Apache Geode Spawns ‘All Sorts of In-Memory Things’
Geode is a distributed, in-memory compute and data-management platform that elastically scales to provide high throughput and low latency for big data applications. It pools memory, CPU, and network resources — with the option to also use local disk storage — across multiple processes to manage application objects and behavior.
Using dynamic replication and data partitioning techniques it offers high availability, improved performance, scalability, and fault tolerance.
Geode is “a place where all sorts of in-memory things get developed and depending on how you use the building blocks that Geode is producing, you get various types of products,” said Roman Shaposhnik, director of open source at Pivotal and vice president of technology for the ODPi (Open Data Platform initiative) in an interview.
It can be used to build a database, a data grid, and more. It’s being used for transaction processing; event notification and processing; highly available distributed caching. For instance:
- Data Torrent, the company behind the streaming project Apache Apex, is using Geode together with Apex for an in-memory data exchange layer for big data projects.
- Canadian Imperial Bank of Commerce uses Geode used as a data and compute grid to assess financial risk across multiple trading systems.
- French financial services IT risk management software vendor Murex uses Geode and Storm for near-real-time aggregations and notifications. It uses Geode for immutable events and event logging, but also for continuous queries, a distributed, scalable set of in-memory listeners that use data to identify and push event notifications to clients.
- And Southwest Airlines is using it to improve real-time decision-making in its operations, cargo and crew-scheduling systems as well as its website.
Its abstractions are the cache and region. The cache is a unit of data management, basically a collection of regions.
A region is “a key/value store on steroids,” according to Lamba. They’re distributed and highly concurrent. You can store data in memory, but also push it to disk. A region can be replicated — each member in the cluster gets the same data — or you can choose to partition the data across a number of nodes, which is a more scalable solution.

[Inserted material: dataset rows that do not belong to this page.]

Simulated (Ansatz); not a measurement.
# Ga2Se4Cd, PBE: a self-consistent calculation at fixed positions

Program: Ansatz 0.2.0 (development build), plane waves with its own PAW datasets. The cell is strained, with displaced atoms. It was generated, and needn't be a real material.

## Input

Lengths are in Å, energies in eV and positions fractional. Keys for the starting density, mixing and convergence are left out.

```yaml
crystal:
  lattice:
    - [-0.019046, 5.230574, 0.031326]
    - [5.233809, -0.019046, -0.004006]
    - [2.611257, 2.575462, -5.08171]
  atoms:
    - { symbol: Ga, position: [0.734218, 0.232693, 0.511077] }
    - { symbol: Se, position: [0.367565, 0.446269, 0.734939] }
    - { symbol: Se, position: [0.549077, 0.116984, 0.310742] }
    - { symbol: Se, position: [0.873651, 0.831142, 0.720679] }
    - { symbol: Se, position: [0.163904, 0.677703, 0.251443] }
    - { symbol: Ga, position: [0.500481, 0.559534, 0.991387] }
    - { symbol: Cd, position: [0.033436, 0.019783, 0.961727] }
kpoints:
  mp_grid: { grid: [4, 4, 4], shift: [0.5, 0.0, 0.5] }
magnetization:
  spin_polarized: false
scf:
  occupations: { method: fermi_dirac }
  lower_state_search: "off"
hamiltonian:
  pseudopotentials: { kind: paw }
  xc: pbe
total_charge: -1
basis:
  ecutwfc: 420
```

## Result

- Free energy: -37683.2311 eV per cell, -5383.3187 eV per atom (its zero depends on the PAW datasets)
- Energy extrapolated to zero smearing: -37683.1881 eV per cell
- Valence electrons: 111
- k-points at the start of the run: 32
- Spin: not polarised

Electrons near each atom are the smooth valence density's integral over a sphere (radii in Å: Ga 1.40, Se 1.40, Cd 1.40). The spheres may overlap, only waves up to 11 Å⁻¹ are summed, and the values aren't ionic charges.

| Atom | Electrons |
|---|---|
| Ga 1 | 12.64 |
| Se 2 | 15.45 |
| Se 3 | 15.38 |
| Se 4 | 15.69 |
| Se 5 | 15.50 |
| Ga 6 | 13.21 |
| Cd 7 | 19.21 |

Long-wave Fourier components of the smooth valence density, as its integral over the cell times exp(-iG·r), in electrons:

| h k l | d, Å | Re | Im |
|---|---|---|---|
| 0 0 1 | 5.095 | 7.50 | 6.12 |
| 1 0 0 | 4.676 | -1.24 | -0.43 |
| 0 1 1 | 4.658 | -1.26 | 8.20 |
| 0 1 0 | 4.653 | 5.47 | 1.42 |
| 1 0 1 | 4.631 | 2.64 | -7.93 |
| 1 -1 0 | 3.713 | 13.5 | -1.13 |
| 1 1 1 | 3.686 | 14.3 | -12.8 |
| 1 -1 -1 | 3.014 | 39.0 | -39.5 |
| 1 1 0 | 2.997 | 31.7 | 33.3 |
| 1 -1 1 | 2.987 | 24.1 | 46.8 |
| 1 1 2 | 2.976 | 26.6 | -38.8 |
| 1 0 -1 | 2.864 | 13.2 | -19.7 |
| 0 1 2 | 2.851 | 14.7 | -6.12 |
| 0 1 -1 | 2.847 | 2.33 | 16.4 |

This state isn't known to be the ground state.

Because it highly values consistency, if you make two copies of the data, it ensures the primary data and the two redundant copies are consistent before returning an acknowledgment back to the user saying the put, for example, has completed.
For a replicated region, you can choose to do asynchronous sends to other members; that’s not allowed for partitioned regions.
A member is a role — a client, a server. It’s a layer where you can store data. It’s embeddable in the application. It can be defined as a client cache. You can have different configurations or topologies that you can configure it to, Lamba explained.
For data that’s looked up frequently, you can create a local copy of that data — a client cache — within your application, that’s synchronized with the main copy.
It also has a discovery service called Locator that helps Geode servers find each other and Geode clients to find the servers.
It’s a peer-to-peer system. If the locator goes down, the other servers still know what the others are doing and will be able to resolve issues among themselves. You can add servers to scale, and they discover and know each other.
Geode can be used anytime you’re having trouble scaling your relational database to meet your application needs, according to Bawaskar.
“We’ve also seen it used to implement the CQRS (Command Query Responsibility Segregation) pattern. The idea is the ability to scale your reads and writes independently. Typically would use a system like Kafka that deals with all the events coming into your system, then because Geode has the query semantics as well as the continuous query functionality, you use Geode on the CQRS pattern.
“Also for applications that need to be deployed across geographies in an active-active manner, Geode can do that, too,” he said, such as a trading firm with operations in London, Tokyo and New York that wants to use its local cluster, but also replicate that data to the other sites to reconcile and do business processing.
He pointed to CAP theorem, which states that on a partitioned system, you have to choose between consistency or availability because you cannot give up partition tolerance in the cloud. Geode allows users of partitioned systems to choose between greater focus on consistency or availability.
The Geode codebase was originally developed under the name of GemFire by Gemstone Systems in 2002, which was later acquired by VMware. The GemFire technology went to Pivotal when that company was spun out in 2013. Pivotal submitted the GemFire technology to the Apache Incubator in April 2015 under the project name Geode. It became a top-level project last month.
It originally captured interest as the transactional data engine used in Wall Street trading platforms. Now more than 600 enterprises use the technology for high-scale business applications that require low latency and 24×7 availability.
Pivotal announced in 2015 plans to open source its entire big data suite, including GemFire, analytical massive parallel processing (MPP) data warehouse Greenplum Database and HAWQ, an SQL-on Hadoop analytic engine.
Geode and Apache Ignite started out from a similar purpose, according to Shaposhnik, but he sees Ignite moving more toward a SAP HANA replacement.
Pivotal is still developing its commercial GemFire offerings, focusing on Spring integration that involves decoupling the application logic from the database logic, making it easier to switch databases in microservices architectures, according to Shaposhnik.
Since the project’s inception, the bulk of the work has been around refactoring the core of Geode to run on the latest version of jgroups; WAN replication and continuous query functionality; and native client functionality.
“I would love to see the project getting more diverse just by getting more companies participating,” Shaposhnik said. “We have different companies, but let’s be honest, it’s still dominated by Pivotal by a number of contributors.”
He said he believes the governance model will allow the project to achieve to the level of diversity that Spark or Hadoop have, in which 30 percent or less of its contributors come from one company.
Integrations with Spring, Spark and a Redis-to-Geode adaptor are in the works.